The National LGBTQ Task Force announced on Tuesday that it has reversed its decision to cancel a reception hosted by American Jewish and Israeli LGBTQs at its annual conference.
On Tuesday, Breitbart Jerusalem reported that under pressure from anti-Israel critics, the organizers chose to cancel the Friday night reception, citing “concerns from our community.”
Less than two days later, however, National LGBTQ Task Force Executive Director Rea Carey said in a statement, “Having taken in a range of information and seeing what has happened over the last couple of days, I have decided to reverse our decision to cancel the ‘Beyond the Bridge’ reception.”

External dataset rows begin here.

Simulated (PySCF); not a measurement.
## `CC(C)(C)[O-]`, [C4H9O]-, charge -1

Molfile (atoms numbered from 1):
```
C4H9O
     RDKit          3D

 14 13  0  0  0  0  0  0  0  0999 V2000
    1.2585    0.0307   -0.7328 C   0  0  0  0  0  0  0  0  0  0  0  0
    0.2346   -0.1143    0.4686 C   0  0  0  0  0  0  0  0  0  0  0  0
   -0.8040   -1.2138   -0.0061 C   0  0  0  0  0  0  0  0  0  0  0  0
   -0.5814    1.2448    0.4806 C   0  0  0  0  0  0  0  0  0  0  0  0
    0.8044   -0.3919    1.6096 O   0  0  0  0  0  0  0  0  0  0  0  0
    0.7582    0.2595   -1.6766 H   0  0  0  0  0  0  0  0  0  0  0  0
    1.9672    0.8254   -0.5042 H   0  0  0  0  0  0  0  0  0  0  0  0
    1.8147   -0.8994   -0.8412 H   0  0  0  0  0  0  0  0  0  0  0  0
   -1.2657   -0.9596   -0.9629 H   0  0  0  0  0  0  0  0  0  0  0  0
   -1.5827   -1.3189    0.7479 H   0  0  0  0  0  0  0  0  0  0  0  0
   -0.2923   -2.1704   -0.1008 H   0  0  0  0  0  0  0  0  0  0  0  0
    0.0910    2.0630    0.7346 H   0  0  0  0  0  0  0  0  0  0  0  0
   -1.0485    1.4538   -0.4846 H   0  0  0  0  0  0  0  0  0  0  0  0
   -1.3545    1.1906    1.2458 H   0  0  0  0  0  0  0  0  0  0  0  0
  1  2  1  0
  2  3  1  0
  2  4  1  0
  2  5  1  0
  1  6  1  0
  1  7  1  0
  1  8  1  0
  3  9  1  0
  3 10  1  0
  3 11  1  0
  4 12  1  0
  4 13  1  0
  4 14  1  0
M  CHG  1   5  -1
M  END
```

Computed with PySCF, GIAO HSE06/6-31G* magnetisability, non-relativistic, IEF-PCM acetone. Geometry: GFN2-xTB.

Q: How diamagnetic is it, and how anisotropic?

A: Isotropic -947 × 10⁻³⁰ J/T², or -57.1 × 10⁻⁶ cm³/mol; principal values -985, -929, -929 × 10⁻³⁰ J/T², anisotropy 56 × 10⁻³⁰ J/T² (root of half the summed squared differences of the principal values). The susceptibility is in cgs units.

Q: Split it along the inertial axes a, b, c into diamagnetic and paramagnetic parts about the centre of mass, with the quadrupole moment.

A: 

“In reversing the decision today, we want to make it quite clear that the Creating Change Conference will always be a safe space for inclusion and dialogue for people with often widely different views,” said Carey. “It was not at all our intention to censor representatives of the Jerusalem Open House or A Wider Bridge at Creating Change and I apologize that our actions left people feeling silenced.”
The reception was sponsored by A Wider Bridge, an organization devoted to building “LGBTQ connections with Israel,” and Sarah Kala-Meir and Tom Canning of the Jerusalem Open House for Pride and Tolerance were scheduled to speak at the gathering.
Dean Spade, an associate professor at the Seattle University School of Law, was one of the critics leading the campaign to coerce the National LGBTQ Task Force into cancelling the function.
Spade and others accused A Wider Bridge of “pinkwashing,” i.e., promoting Israel’s LGBT rights record in an attempt to deflect attention away from its treatment of the Palestinians. Writing on his blog, Spade slammed A Wider Bridge for “linking LGBT people in the U.S. to Israel, the settler colonial nation engaged in apartheid, condemned by the world.”
A Wider Bridge released a statement thanking Carey and the National LGBTQ Task Force for reversing their decision.
“We look forward to bringing our important work, and the work of Jerusalem Open House, to Creating Change in Chicago,” read A Wider Bridge’s statement. “Our goal is to always engage in constructive dialogue that will further our cause, and now we can continue our important work for our worldwide community.”
For his part, Spade expressed disappointment over the Task Force’s decision.
“This indicates that there is a lot of work still to do to build understanding and discernment within the Task Force about how Israel advocacy organizations use pinkwashing,” Spade told the Washington Blade.
“These events are still a victory for those who oppose pinkwashing because they have raised this conversation to national attention and are providing an opportunity for meaningful engagement in queer and trans communities about how purportedly ‘pro-gay’ propaganda works and why opposing racism, occupation, and apartheid is essential to our liberation,” added Spade.